I'm trying out using Python's type annotations with abstract class.
My __init__ function looks like this:
from abc import ABCMeta
class SomeClass(object, metaclass=ABCMeta):
def __init__(self, *args, **kwargs):
print("Initiating %s object.", self.__class__.__name__)
self.username = kwargs['data']
assert isinstance(self.username, str)
is_premioum = kwargs.get('premioum', False)
self.money_investmant = kwargs.get('investmant')
if isinstance(self.money_investmant, str):
self.money_investmant = float(self.money_investmant)
As you can see, kwargs could contain arguments from a several number of types- float, bool and str.

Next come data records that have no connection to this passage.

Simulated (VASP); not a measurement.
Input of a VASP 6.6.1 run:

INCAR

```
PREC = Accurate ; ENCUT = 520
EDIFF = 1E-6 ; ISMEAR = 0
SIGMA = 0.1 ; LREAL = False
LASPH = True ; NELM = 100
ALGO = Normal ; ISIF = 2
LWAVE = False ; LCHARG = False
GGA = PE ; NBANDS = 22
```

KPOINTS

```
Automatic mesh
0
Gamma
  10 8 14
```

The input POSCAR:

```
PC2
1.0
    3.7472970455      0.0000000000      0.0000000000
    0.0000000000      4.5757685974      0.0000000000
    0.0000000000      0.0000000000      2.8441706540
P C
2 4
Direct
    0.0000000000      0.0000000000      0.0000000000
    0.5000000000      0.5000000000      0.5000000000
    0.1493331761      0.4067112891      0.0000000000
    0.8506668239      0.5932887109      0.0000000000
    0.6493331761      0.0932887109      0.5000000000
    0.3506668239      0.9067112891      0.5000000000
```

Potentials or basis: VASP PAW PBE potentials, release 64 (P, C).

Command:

Now, I am trying to write the type annotation for the function, that looks like this:
def __init__(self, *args, **kwargs: Union[bool, str, float]) -> None:
But my PyCharm IDE alerts me:
Except type 'Integral', got 'str' instead
And:
Cannot find referance 'get' in bool | str | float'
Am I doing something wrong?
How should I write the type annotation for kwargs if it contains arguments from multiple types?
See this bug and this bug on the issue tracker for PyCharm. This is apparently an issue with PyCharm's checker; mypy (another type checker for Python) does not complain when I execute similar code.